A Man of Independent Mind by L A Hall (2019)
I have a cold, so it's time for comfort reading! This is basically the 14th in the
series, so don't start here. I wasn't quite sure what to expect of this volume focusing on the character Alexander "Sandy" MacDonald--it starts out with some diary entries shedding light on previous events from his POV, but then it jumps forward in time quite a lot, and we get the story of two close friends supporting each other and both grieving their romantic partners. I really enjoyed that part, it was beautiful and sympathetic. Later on we
finally get Sandy and Clorinda having sex in the spirit of scientific enquiry, which I had been wanting to read. *gleeful* I mean, it's not like I ship them as anything other than close friends, but there had been a certain tension/curiosity there. And then there's a final part where Sandy meets someone new and also there are complications surrounding the Bexbury inheritance. All very enjoyable, A+ comfort reading.

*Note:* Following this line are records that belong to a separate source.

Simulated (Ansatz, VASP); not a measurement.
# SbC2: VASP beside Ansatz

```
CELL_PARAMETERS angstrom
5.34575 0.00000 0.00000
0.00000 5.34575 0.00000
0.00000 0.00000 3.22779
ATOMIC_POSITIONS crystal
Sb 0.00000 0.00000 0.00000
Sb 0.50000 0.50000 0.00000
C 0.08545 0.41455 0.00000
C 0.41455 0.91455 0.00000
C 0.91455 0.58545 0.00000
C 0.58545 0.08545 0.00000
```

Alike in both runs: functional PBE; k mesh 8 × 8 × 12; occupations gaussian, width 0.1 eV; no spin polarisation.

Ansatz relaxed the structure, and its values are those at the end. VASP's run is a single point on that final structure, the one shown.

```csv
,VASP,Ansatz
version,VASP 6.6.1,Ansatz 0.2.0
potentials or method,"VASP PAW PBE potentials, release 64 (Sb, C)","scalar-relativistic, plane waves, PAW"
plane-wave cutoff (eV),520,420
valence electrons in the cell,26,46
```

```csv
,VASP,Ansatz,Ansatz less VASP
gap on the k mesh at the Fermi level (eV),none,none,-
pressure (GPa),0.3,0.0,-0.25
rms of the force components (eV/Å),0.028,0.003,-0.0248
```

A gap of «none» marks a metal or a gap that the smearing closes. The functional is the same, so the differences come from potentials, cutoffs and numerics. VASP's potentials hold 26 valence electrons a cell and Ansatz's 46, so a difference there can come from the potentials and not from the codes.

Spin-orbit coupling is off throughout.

A Stranger Came Ashore by Mollie Hunter (1975)
A Scottish children's (young adult?) book about selkies, which I enjoyed a lot--it's told from the POV of the twelve-year-old human Robbie and has intriguing folklore and details of the nature and culture of Shetland. I do have thoughts about gender, though? The most common selkie story I've read is the one about a female selkie whose skin is stolen by a man, and then she becomes his wife and bears his children, and years afterwards she finds her skin again and leaves. This is not that. I think you only need to read the back cover to figure out that the male stranger who comes ashore is the selkie, and that he is a threat to the family's daughter. So in both cases, regardless of whether it's the man or the woman who is the selkie, it's the man who is the threat. Which I guess makes sense, because patriarchy, but it makes for a very different view on the selkies.
Oh, and you might be interested to know that Annick Trent has a free novelette out:
Harvest Season, which is historical f/f with two working-class protagonists.